The drive unit 40 is a mechanism that rotates the rotary table 10 with the book 200 being pressed by the pressing unit 20. As illustrated in FIG. 5, the drive unit 40 has a rotary shaft 41 extending in the perpendicular direction and connected to the under face of the table body 11, a bearing 42 that supports the rotary shaft 41, and a motor 43 that rotates the rotary shaft 41 about a rotation axis RA.

As illustrated in FIG. 1, the drive unit 40 has a motion mechanism 44 that moves the rotary table 10 and the pressing unit 20 in directions in which the rotary table 10 and the pressing unit 20 come close to or are spaced away from the cutting unit 30. The motion mechanism 44 moves the rotary table 10 relative to the cutting unit 30 and thereby switches the state between a cutting state of being capable to cut the book 200 and a non-cutting state of being not capable to cut the book 200.

The cutting unit 30 has a cutting knife 31, a receiving part 32, and a drive mechanism (not illustrated) that moves the cutting knife 31 to come close to or be spaced away from the receiving part 32. The cutting unit 30 moves the cutting knife 31 from the non-cutting position (the position illustrated in FIG. 1) to the cutting position (the position where the cutting knife 31 comes into contact with the receiving part 32) by the drive mechanism when the book 200 is in the cutting state set by the motion mechanism 44. The book 200 is cut when the cutting knife 31 comes into contact with the book 200 and then moves to the receiving part 32. The cutting unit 30 cuts each of three sides of the fore edge 201, the top edge 202, and the bottom edge 203 of the book 200 that are edges except for the spine 204.

The transport unit 50 has a chuck head 51 configured to grip a cut book 200, as illustrated in FIG. 1. The transport unit 50 uses a drive mechanism (not illustrated) to transport the chuck head 51 gripping the book 200 in the transport direction TD from the cutting unit 30 to a stacking position where a shelf 61 of the accumulation unit 60 is arranged.

The accumulation unit 60 has the shelf 61 on which the cut book 200 may be placed, a lift mechanism 62 that lifts and lowers the shelf 61, and a conveyer 63 that supplies the book 200 placed on the shelf 61 to an input port 71 of the discharge unit 70.

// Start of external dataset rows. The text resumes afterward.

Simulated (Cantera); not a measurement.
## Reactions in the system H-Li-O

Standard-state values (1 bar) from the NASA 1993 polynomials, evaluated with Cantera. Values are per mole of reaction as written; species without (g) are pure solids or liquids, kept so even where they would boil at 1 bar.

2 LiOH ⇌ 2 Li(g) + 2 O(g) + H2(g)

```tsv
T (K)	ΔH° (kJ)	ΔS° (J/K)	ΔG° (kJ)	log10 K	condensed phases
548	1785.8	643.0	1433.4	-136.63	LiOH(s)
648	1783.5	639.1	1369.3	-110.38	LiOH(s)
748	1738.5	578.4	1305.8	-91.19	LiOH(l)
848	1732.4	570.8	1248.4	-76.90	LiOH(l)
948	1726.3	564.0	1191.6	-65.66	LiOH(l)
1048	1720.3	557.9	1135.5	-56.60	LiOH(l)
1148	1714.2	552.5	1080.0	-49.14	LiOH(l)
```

The discharge unit 70 is formed of a belt conveyer, a drive roller conveyer, or a free roller conveyer and is a device that discharges the book 200 supplied from the accumulation unit 60 to the input port 71. Herein, the operation of stacking the book 200, which is transported from the cutting unit 30 by the transport unit 50, on the stacking position of the accumulation unit 60 and discharging the book 200 from the accumulation unit 60 to the discharge unit 70 will be described with reference to FIG. 6 to FIG. 8.

FIG. 6 is a front view illustrating the transport unit 50, the accumulation unit 60, and the discharge unit 70 and illustrates a state where the book 200 is not stacked on the shelf 61. The shelf 61 is arranged at the same level as the output port 33 of the cutting unit 30. The accumulation unit 60 transports the book 200 in the transport direction TD by the transport unit 50 from the state illustrated in FIG. 6 and then lowers the shelf 61 by a distance corresponding to the thickness of the book 200, and this results in the state illustrated in FIG. 7.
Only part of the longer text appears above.